Twice in one week the Federal Deposit Insurance Corp. Improvement Act - talk about the need for Truth-in-Labeling - reared its ugly head.

The first time was when a reporter asked my views of the law on the eve of its fifth anniversary.

The second was when Paul Horvitz, chair of banking and finance at the University of Houston, sent me a piece he had written on this law.

Mr. Horvitz's letter said he had recently come across a 1989 story in the American Banker in which I had predicted that the Bank Insurance Fund would reach 1.25% of insured deposits by 1995. Mr. Horvitz went on to say: "That was pretty impressive forecasting, particularly if one remembers the situation when it was made."

I looked up the American Banker article, which reported a study done by my colleague Jim Marino and me. Our study responded to one by Dan Brumbaugh, Robert Litan, and Andrew Carron. (Mr. Brumbaugh, you may recall, predicted - incorrectly - on ABC's "Nightline" that some very large banks would fail, and named them.)

The Brumbaugh-Litan-Carron study, we pointed out, was far too pessimistic. It overstated the likely losses of the Bank Insurance Fund and understated its future income.

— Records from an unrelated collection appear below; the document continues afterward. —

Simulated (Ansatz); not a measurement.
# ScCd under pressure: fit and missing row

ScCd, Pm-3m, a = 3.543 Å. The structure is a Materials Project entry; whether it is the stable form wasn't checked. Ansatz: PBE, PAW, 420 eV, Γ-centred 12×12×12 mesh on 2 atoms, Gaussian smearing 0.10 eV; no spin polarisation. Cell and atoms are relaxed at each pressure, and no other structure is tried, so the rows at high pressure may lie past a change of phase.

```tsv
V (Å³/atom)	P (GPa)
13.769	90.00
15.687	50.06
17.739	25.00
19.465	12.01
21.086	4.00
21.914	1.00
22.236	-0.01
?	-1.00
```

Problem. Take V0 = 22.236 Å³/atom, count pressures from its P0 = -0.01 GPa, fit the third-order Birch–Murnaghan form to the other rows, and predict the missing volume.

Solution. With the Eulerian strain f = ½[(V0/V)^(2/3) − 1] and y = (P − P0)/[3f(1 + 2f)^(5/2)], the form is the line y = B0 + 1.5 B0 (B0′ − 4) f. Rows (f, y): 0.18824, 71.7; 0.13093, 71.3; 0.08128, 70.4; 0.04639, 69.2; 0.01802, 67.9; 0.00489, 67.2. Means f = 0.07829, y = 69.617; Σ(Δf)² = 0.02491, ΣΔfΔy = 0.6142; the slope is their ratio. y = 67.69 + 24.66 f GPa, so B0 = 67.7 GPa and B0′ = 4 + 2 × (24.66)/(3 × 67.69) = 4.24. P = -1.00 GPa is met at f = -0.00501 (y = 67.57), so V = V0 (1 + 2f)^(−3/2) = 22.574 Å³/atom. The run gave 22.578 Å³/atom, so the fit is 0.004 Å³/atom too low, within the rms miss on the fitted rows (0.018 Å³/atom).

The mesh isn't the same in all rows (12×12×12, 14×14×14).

The flaws in that study paled in comparison to studies by others that followed. The "my loss number can top your number" mania reached its zenith in 1991. The Washington Post published a study declaring that the Federal Deposit Insurance Corp. was insolvent by more than $100 billion.

It's important to remember the climate of hysteria about banks that existed in the late 1980s and early 1990s. It led to a gross over-reaction by government policymakers in a number of ways, adoption of FDIC Improvement Act being the most egregious.

The U.S. will once again experience serious banking problems. When we do, this law, which requires a by-the-numbers approach to supervision, will be a serious obstacle to resolving them.

The act would have made it enormously more difficult and expensive to cope with at least two of the threats to the banking system in the 1980s. Thankfully, we have not yet compounded the mistake by adopting full "mark- to-market" accounting, as the act's proponents would have us do.

If its "early intervention" rules had forced the FDIC to close all of the marginal savings banks in the period of skyrocketing interest rates in the early 1980s, the losses would have exceeded $100 billion.

Instead, the FDIC was able to use good judgment. It shut down the savings banks that were beyond repair and supervised very closely those that might be able to recover in a lower interest rate climate. The total cost to the FDIC of the savings bank cleanup was roughly $2 billion.

I shudder to think what might have happened to the banking system had the 1991 law forced the regulators to confront substantially more aggressively the LDC debt problems in the mid-1980s. Several money-center banks would have been rendered insolvent.

One could argue that the regulators should not have allowed the LDC debt problem to develop. One could also argue that the regulators should have required somewhat faster writedowns of the loans once the problems became apparent.

But one cannot argue convincingly that our nation would have been well served by the simultaneous failure of many of its largest banks.

The FDIC Improvement Act would not have prevented the savings bank or LDC debt problems from occurring. Nor would it have caused the regulators to be any more adept at identifying the problems in a timely way. It simply would have made it more difficult and expensive to handle the situations once they were discovered.

We should repeal this law before it causes irreparable damage.

Mr. Isaac, a former chairman of the Federal Deposit Insurance Corp., is chairman and chief executive officer of Secura Group, a financial services consulting firm based in Washington.